New Law Lessens Impact Of SAGE Test On Teachers
With the passage of the federal Every Student Succeeds Act last year, states may now have more freedom to implement their own education policies. Utah quickly followed this year with two new laws designed to reduce the emphasis on standardized testing in teacher evaluations.
HB 200 and HB 201, introduced by Democratic state Rep. Marie Poulson and signed by Republican Gov. Gary Herbert, will reduce the amount of standardized testing as well. Tami Pyfer, Herbert’s education advisor, said that Utah’s SAGE test was only intended to evaluate students, not teachers.
“Previously, 20 percent of a teacher’s evaluation was based on a student’s SAGE score in math, English, and science because those are the only three subjects that are tested in SAGE,” Pyfer said. “The SAGE test was never designed to be used to evaluate teachers; it’s designed to measure growth and knowledge of students.”
Under the Every Child Succeeds Act, states are still required to submit accountability plans to the U.S. Department of Education. Pyfer said that Utah now has a flexibility that was not there under No Child Left Behind.

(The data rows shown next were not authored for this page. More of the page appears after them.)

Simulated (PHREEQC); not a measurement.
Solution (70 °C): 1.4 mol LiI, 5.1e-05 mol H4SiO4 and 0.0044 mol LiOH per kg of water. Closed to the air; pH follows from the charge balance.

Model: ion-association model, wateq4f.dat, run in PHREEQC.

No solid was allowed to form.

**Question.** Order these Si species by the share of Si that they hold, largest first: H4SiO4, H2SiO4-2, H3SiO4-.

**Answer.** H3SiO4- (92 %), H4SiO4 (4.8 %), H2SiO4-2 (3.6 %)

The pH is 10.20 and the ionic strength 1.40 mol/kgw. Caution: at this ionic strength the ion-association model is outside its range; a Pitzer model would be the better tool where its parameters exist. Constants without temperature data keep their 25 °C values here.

“The exciting thing about this is that the changes to ESSA, which is the new law that replaced No Child Left Behind, those changes are what has made it possible for us to do this in the state,” she said. “It has given more flexibility to the states to determine their own accountability systems, to determine their testing systems. We are now able to make a difference in lowering the amount of tests we take and lowering the high stakes that are attached to tests in Utah.”
School districts in Utah may now also choose to just give the ACT test instead of the state’s SAGE test to their eleventh graders.